With the forward and backward pass accelerated with AMP and NHWC memory layout, the remaining NVTX ranges we added to the profile stand out, namely the zero_grad
marker and optimizer.step
.
To speed up the zero_grad
, we can add the following argument to the zero_grad
call:
self.model.zero_grad(set_to_none=True)
This optional argument allows PyTorch to skip memset operations to zero out gradients and also allows PyTorch to set gradients with a single write (=
operator) instead of a read/write (+=
operator).
If we look closely at the optimizer.step
range in the profile, we see that there are many indivdual pointwise operation kernels launched. To make this more efficient, we can replace the native PyTorch SGD optimizer with the FusedSGD
optimizer from the Apex
package, which fuses many of these pointwise
operations.
Finally, as a general optimization, we add the line torch.backends.cudnn.benchmark = True
to the start of training to enable cuDNN autotuning. This will allow cuDNN to test and select algorithms that run fastest on your system/model.
Search train.py
for comments labeled # EXTRA
to see where we've added changes for these additional optimizations.

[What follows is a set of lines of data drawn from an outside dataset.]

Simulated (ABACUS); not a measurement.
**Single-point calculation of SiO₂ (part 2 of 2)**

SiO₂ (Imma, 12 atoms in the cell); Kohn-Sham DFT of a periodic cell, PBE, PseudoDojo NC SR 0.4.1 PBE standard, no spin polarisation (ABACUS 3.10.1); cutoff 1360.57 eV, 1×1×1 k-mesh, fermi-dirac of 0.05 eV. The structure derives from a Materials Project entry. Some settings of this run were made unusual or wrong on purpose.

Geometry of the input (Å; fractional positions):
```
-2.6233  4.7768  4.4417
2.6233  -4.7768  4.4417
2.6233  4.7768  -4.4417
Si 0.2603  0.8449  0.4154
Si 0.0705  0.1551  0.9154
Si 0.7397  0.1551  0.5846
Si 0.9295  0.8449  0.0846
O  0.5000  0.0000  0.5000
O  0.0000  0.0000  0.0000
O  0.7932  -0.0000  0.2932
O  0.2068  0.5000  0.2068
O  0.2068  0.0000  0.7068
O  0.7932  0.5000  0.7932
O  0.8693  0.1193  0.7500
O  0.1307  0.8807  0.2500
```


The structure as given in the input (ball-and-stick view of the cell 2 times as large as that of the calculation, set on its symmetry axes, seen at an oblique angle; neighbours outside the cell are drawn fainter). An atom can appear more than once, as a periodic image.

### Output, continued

To run the script on a single GPU with AMP enabled, NHWC memory format and these additional optimizations, use the following command:
$ python -m torch.distributed.launch --nproc_per_node=1 train.py --config=bs256-amp-nhwc-extra-opts
With all these features enabled, this is the performance of the script using the NGC PyTorch 20.10 container for the first two epochs on a 16GB V100 card:
INFO - Starting Training Loop...
INFO - Epoch: 1, Iteration: 0, Avg img/sec: 51.52879474970972
INFO - Epoch: 1, Iteration: 20, Avg img/sec: 2428.815812361664
INFO - Epoch: 1, Iteration: 40, Avg img/sec: 2471.928460752096
INFO - Epoch: 1, Iteration: 60, Avg img/sec: 2461.6635515925623
INFO - Epoch: 1, Iteration: 80, Avg img/sec: 2461.5230335547976
INFO - Epoch: 1, Iteration: 100, Avg img/sec: 2470.371590429863
INFO - Epoch: 1, Iteration: 120, Avg img/sec: 2462.8998420750218
INFO - Epoch: 1, Iteration: 140, Avg img/sec: 2567.007655538539
INFO - Epoch: 1, Iteration: 160, Avg img/sec: 2531.0173058079126
INFO - Epoch: 1, Iteration: 180, Avg img/sec: 2577.144387068793
INFO - Time taken for epoch 1 is 30.52899408340454 sec
INFO - Epoch: 2, Iteration: 0, Avg img/sec: 410.57308753695185
INFO - Epoch: 2, Iteration: 20, Avg img/sec: 2547.8182536936824
INFO - Epoch: 2, Iteration: 40, Avg img/sec: 2519.104752035505
INFO - Epoch: 2, Iteration: 60, Avg img/sec: 2529.822264348943
INFO - Epoch: 2, Iteration: 80, Avg img/sec: 2539.450348785371
INFO - Epoch: 2, Iteration: 100, Avg img/sec: 2533.167522740291
INFO - Epoch: 2, Iteration: 120, Avg img/sec: 2542.63597641221
INFO - Epoch: 2, Iteration: 140, Avg img/sec: 2502.990963521907
INFO - Epoch: 2, Iteration: 160, Avg img/sec: 2525.3185224087124
INFO - Epoch: 2, Iteration: 180, Avg img/sec: 2501.353650885946
INFO - Time taken for epoch 2 is 25.808385372161865 sec
We can run a final profile with all the optimizations enabled (using --config=bs256-amp-nhwc-extra-opts-prof
) with Nsight Systems. Loading this profile and zooming into a single iteration, this is what we see now:
With these additional optimizations enabled in PyTorch, we see the length of the zero_grad
and optimizer.step
ranges are greatly reduced, as well as a small improvement in the forward/loss/backward
time.
Now that we have model training code that is optimized for training on a single GPU,
we are ready to utilize multiple GPUs and multiple nodes to accelerate the workflow
with distributed training. We will use the recommended DistributedDataParallel
wrapper in PyTorch with the NCCL backend for optimized communication operations on
systems with NVIDIA GPUs. Refer to the PyTorch documentation for additional details
on the distributed package: https://pytorch.org/docs/stable/distributed.html
We use the torch.distributed.launch
utility for launching training processes
on one node, one per GPU. The submit_multinode.slr
script shows how we use the utility with SLURM to launch the tasks on each node
in our system allocation.
In the train.py script, near the bottom in the main script execution,
we set up the distributed backend. We use the environment variable initialization
method, automatically configured for us when we use the torch.distributed.launch
utility.
In the get_data_loader
function in
utils/cifar100_data_loader.py, we use the
DistributedSampler from PyTorch which takes care of partitioning the dataset
so that each training process sees a unique subset.
In our Trainer's __init__
method, after our ResNet50 model is constructed,
we convert it to a distributed data parallel model by wrapping it as:
self.model = DistributedDataParallel(self.model, ...)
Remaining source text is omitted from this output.